Sir John Shurley (1568 – 25 April 1631) was an English politician who sat in the House of Commons in 1625.
Shurley was the son of Thomas Shurley of Isfield, Sussex, by his first wife Anne Pelham, daughter of Sir Nicholas Pelham of Laughton, East Sussex and Anne Sackville; and great-grandson of John Shurley (died 1527) who held the office of Cofferer to King Henry VIII. Sir George Shurley, Lord Chief Justice of Ireland, was his younger brother. Through his mother, he had a useful family connection to Elizabeth I: his grandmother was a first cousin of Anne Boleyn. He matriculated on entry to Hart Hall, Oxford on 22 June 1582, aged 14. He was a student of the Middle Temple in 1591. He succeeded his father in 1579 and was knighted on 11 May 1603. In 1593 he was elected MP for East Grinstead, in 1597 for Steyning and in 1604 for Bramber. He was appointed High Sheriff of Surrey and Sussex for 1616–17. In 1625, he was elected member of parliament for Sussex.[1]

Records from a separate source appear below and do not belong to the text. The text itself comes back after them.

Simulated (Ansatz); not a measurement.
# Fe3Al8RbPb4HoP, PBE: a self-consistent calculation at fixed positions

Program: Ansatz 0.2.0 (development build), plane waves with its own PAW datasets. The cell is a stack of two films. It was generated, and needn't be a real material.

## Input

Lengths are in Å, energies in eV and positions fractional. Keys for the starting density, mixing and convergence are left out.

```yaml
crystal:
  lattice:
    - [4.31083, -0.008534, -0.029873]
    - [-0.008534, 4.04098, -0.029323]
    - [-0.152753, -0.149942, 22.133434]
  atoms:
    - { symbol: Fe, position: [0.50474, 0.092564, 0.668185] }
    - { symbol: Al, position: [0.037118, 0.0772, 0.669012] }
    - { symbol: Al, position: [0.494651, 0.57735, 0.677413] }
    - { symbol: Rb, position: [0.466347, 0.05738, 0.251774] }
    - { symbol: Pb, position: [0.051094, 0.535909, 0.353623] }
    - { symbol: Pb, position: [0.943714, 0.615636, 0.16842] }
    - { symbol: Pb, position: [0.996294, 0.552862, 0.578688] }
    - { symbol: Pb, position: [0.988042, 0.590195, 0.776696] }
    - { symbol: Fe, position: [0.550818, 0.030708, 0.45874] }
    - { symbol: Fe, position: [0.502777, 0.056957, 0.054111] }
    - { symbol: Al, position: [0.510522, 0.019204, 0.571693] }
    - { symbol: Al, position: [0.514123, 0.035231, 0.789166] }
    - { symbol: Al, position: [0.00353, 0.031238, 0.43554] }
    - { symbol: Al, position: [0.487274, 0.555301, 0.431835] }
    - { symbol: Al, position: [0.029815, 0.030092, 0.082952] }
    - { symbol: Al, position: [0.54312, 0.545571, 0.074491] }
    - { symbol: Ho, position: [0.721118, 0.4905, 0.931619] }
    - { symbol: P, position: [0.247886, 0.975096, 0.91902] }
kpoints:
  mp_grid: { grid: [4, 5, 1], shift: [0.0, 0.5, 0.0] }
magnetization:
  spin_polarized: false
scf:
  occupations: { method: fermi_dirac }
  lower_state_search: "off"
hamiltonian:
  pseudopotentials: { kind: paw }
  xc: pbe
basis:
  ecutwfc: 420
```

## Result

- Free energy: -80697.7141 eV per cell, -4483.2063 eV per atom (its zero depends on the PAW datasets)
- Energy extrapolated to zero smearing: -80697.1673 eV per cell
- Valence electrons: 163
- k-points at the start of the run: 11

Shurley died at Lewes at the age of about 62.[1] He had married firstly his cousin Jane Shurley, daughter of Sir Thomas Shurley, and secondly Dorothy Goring, daughter of George Goring of Danny House, Sussex and Mary Everard, and widow of the wealthy ironmaster Sir Henry Bowyer. Her husband praised Dorothy as being "the kindest of stepmothers" to his children by Jane. He was survived by five daughters from his first marriage but had no surviving son, and Isfield passed to his brother George's son Robert, and later by marriage into the Radcliffe family. Sir John's best-known daughter was Jane (died 1666), who married as her third husband the leading statesman Denzil Holles, 1st Baron Holles.